Nowhere does it say or imply that a President may be impeached in the absence of wrongdoing. In fact, the wording of Article I, Section 3 makes it quite clear that a “conviction” is strongly associtated with DIShonorable conduct.
Now, perhaps we may think that Congress should sit in judgment of whether a sitting President is eligible to serve in that office – and that is a fair debate – but the impeachment procedure is clearly not appropriate. A similar, non-impeachment process would have to be devised and utilized.
It is worth pointing out that the Constitution does not specifically say that removal must be accomplished by impeachment. Additionally, the 20th Amendment expressly provides that the vice president is to serve as president if the president-elect “failed to qualify” at the beginning of the new term. Unfortunately, the amendment does not state how such matters of “qualification” are to be determined, whether by Congress or the courts, or whether eligibility is a subset of “qualification” (although I think that is the case).
“For a court to take it upon itself to substitute its judgement for that of Congress would be improper and dangerous.”

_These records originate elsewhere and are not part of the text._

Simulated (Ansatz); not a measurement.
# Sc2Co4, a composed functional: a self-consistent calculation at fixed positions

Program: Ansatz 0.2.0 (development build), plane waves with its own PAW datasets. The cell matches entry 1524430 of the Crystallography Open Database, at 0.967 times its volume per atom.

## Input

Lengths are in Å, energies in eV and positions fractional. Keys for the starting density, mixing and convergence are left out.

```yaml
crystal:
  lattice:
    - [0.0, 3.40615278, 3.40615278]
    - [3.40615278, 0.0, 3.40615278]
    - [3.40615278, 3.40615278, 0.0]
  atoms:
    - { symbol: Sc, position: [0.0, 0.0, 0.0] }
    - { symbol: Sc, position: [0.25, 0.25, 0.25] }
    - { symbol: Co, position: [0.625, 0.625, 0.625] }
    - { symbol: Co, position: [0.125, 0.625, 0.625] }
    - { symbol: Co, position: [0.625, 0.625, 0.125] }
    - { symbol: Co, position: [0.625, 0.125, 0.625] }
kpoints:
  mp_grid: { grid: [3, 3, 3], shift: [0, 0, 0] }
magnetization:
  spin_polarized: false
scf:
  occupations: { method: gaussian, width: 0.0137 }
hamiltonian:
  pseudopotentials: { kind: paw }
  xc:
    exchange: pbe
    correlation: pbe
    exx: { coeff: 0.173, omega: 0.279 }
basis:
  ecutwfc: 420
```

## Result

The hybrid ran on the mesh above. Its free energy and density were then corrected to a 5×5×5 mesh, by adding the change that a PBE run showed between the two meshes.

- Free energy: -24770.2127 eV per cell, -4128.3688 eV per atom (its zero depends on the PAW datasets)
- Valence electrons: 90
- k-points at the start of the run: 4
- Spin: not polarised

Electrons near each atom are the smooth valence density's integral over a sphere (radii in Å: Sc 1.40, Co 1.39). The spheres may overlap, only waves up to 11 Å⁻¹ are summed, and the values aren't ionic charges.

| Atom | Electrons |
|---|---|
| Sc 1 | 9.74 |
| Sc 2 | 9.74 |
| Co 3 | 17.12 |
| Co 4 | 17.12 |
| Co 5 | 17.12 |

Perhaps, but that does not answer the question of whether the courts have the power to render such a judgment nonetheless.
“Even impeachment is (or should be) reserved for acts committed in the President’s official capacity and involving government entities.”
But is the lack of eligibility an “act”?
“Congress clearly has the power to consider whether the President has “failed to qualify” – as well as determining the manner of selection of the President if neither the President-elect nor VP-elect are qualified.”
Any strained interpretation of the 20th Amendment that permits Congress to reject a state’s electors at its discretion would be an unconstitutional and disastrous usurpation of power from the states. It would render meaningless the Constitution’s provision that the state legislatures have the right to appoint electors “in such Manner as [they] may direct.”
Seems like a reasonable ruling. What is significant for purposes of our discussion is that the ruling was rendered by a court, and not a legislative body.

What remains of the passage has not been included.